Is it always clear when you are done sleep training? Not for everyone, unfortunately. Success in sleep training, like so many things, is on a continuum. What is success for you might not be for someone else.
It also depends on your expectations and what your goal is from sleep training.
For some parents, sleep training means allowing their baby to fuss a few minutes and voila, they start to sleep 10-12 hours a night. For other parents, it won’t be quite as smooth. They might take 2-3 weeks using a no-cry sleep training method and have a baby who sleeps 10-12 hours per night.
Or, parents might use acry it out method and in 2-3 nights, they are also sleeping through the night.
Still, there are the few of us who don’t fall into either camp. We struggle on and off for the better part of however much time it takes. We get on a path that starts to work and then baby gets sick. Perhaps we start seeing some improvement and baby gets teeth. Our toddler has a language explosion, starts to walk, or starts to have nightmares, and we fall back once again. We have a new baby and our toddler stops napping, becoming a mess before bedtime. The setbacks can be numerous.
How do you know when you’re done?
This is what “finished” looks like.
For many, it will be obvious when you are done because you will be well-rested and, most importantly, so will your baby. You may have temporary setbacks, but your baby bounces back to normal quickly. But, what if you’ve done cry-it-out and your baby is still crying every night? What do you do? Does that mean it didn’t work?
If your baby fusses or cries lightly for 5-10 minutes, drifts off to sleep and you don’t hear a peep for 10-12 hours except for feedings, you most likely just have a baby who unwinds a little before sleep. When my baby was in a good place, he would often unwind, almost moaning or humming himself to sleep.
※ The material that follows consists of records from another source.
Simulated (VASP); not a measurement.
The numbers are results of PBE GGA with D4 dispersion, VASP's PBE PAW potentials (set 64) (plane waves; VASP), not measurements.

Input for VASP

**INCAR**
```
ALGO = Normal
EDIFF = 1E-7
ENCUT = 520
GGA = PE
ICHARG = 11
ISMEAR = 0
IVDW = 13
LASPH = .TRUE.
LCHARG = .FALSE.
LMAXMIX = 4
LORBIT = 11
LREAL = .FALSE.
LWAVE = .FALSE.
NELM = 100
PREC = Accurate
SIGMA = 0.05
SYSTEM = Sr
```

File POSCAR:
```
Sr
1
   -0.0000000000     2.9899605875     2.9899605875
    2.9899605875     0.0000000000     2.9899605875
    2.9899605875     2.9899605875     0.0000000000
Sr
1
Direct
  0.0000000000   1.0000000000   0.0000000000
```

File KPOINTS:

I think it’s possible that a stranger might think he was crying or fussing, but I knew him best and I know he wasn’t crying. He would sleep well at night, and there was a time that I’d go in too early in the morning where he’d be “talking” and would fuss at me for coming in too soon! Most importantly, he was very happy in the morning with a good night’s rest.
If your baby is crying hard for 10 minutes, then settles down, it’s still possible that that’s going to be as good as it gets for the time being. We have been at this stage, too, unfortunately. We went through a time my son would cry hard for 5-10 minutes, we’d go in and re-settle him and he’d go right to sleep. It was a little frustrating, but fairly easy to deal with. Knowing him today, no doubt it was the same reason as now that he just didn’t want the day to end, even though he was exhausted.
This is what “still working” looks like.
If your baby is crying hard for over 10 minutes (I am generalizing — you know your baby best) and it’s been longer than a week of sleep training, most likely you have a lingering problem. In babies, this problem is probably over-tiredness and you need to bump bedtime EARLIER.
Even after sleep training, my son would get over-tired, over-stimulated, and cry at bedtime some nights. He was fed, dry, etc. and was just TIRED! It was very frustrating. We couldn’t soothe him all the way to sleep every time because that led to our 3 hour rocking marathons every night. Or, worse, waking every so many hours for re-rocking / re-soothing.
My husband and I were still basically at the best place we could be at the time. We tried with everything we had to keep bedtime early enough. Even now, he will get cranky when he’s tired, but insists “I’m not tired!” Then promptly falls asleep 5 minutes later, literally.
For toddlers, crying at bedtime or resisting bedtime could be over or under-tired, depending on the schedule and temperament. Without knowing the specific details, it’s difficult to know which one it is. In general, if your toddler was going to bed fine and all of a sudden started fighting the routine, she may need a longer wake-time before bedtime. If she recently transitioned naps, you might need to consider less.
There are many times you might have setbacks. If things haven’t improved in 2-3 weeks, regardless of the method, you might want to re-evaluate your chosen method to get your baby or toddler to sleep.